A recent case of forced demolition has raised attention to the protection of citizens’ rights and fair conflict resolution in China.
On 13 November this year, the forcible demolition  of a private building, ordered by the Chengdu local government, led to the suicide of one of its owners, Tang Fuzhen, who poured gasoline and set fire on herself. The house stands in the way of a district government’s project to link two roads. Comparisons  were made with a case that happened last year, where a woman in the Minhang district of Shanghai threw self-made petrol bombs at a demolition crew preparing to destroy her house, which is the site of a transportation hub for the 2010 Shanghai Expo.
Cases like these are known as ‘nail houses’, referring to homeowners who refuse to move from demolition zones, usually because of disagreement with the compensation offered. The most famous one was the Chongqing nail house  case in 2007, when a Chinese couple reached negotiated agreement with the developer after 3 years of standoff.
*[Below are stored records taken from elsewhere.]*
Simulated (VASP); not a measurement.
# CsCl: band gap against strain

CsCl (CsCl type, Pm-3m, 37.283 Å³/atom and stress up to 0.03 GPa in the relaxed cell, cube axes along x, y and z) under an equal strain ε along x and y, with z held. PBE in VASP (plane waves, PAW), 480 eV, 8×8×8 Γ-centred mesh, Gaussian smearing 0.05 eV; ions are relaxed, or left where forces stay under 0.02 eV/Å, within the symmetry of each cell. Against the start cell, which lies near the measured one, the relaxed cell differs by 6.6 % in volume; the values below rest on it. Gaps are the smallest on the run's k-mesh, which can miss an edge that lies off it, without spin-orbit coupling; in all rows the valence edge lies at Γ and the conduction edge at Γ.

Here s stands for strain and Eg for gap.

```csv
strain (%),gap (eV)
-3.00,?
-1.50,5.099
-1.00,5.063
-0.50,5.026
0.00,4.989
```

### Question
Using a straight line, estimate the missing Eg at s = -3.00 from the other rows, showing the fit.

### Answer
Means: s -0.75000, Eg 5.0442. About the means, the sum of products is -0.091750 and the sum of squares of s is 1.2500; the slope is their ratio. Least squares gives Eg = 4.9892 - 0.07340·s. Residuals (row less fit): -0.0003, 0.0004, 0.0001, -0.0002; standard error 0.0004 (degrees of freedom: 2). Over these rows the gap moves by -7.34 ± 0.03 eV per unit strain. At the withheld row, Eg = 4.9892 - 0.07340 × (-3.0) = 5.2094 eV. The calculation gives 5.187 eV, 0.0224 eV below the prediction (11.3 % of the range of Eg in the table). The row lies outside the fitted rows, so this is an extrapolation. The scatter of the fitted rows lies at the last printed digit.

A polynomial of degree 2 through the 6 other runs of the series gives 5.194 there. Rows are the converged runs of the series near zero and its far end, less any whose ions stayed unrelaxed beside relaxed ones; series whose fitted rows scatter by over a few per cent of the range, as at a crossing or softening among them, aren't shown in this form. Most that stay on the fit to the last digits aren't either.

In a recent blog post , well-known blogger Wuyuesanren (五岳散人) compared the peaceful resolution of the Chongqing nail house case with the violent incidents last month:
Wonder if anyone still remembers the ‘toughest nail house’. In that incident, though the demolisher and the demolished were in some kind of opposition, both sides still played by the rules. There were smiles and no real harm.
But judging from recent incidents, it seems that the patience of both sides had worn thin. The oppositions and the results were violent. A while ago, an internal speech of an official was exposed. The official mentioned that forced demolition is an appropriate action, and even stressed that it has to ‘create a situation of siege and massive pressure’ to the oppressed.
These examples show that conflicts between interested parties have reached a level that violent means are necessary. The stronger side, enjoying the favourable conditions, has no patience and sincerity to engage in negotiations. The other side, with much more to lose, could only resort to more violent methods in response. First they would petition, but now they are beginning to hurt themselves to attract more attention.
In an interview  with the International Herald Leader, a Chinese official newspaper, he commented that China’s cases of forced demolition went through three stages:
At the beginning, the flow of pressure is one-way, from the oppressor to the oppressed. The mass media is not yet involved at this stage. In the second stage, the oppressed resort to petition and judicial means. In the third stage, they would hurt themselves as well as the oppressors. Sometimes, there might be collective confrontation or even self-immolation.
One blogger, Yao Hongen (姚鸿恩), talked about a nail house case in the US in his blog  to contrast with those in China. In 2006, Edith Macefield  turned down a US$1 million offer to sell her house to make way for a commercial development in Ballard, Seattle. After Macefield’s death, it was revealed that the house was willed to the new construction project’s superintendent, Barry Martin, for the friendship and care he has shown to the old lady during the construction.
Yao Hongen said:
The old lady did not employ a lawyer; she did not petition; she did not go to Washington to protest; and, needless to say, she did not make petrol bombs or set fire on herself. All she did was to say ‘No’ to the developer.
Among the comments that the post attracted:
新浪网友 (2009-12-06 13:59:47): 中国的小老百姓都是弱势群体，政府想拆就拆，才不管你以后有没有房子住！我们这儿政府就打着灾后重建的旗号，要修建商业街。要强行收回土地，要我们搬走。我们的房子可都是有土地证和房产证的！
Chinese citizens are the vulnerable. The state can demolish whenever they like, and would not care if you had no place to live later! Our government used banners like post-disaster construction to forcibly take away lands. But we do have the land and property certificates!
新浪网友 (2009-12-06 16:31:24): 开玩笑,在中国政府就是最大,执政者就是最狠,逆我者杀!
It’s a joke. In China, the state is the most powerful and the most ruthless. Those standing in the way will be killed!
新浪网友 (2009-12-06 13:21:37): 估计我的有生之年在中国史看不到这样的事情的
Guess I would not see such kind of things happening in China in my lifetime.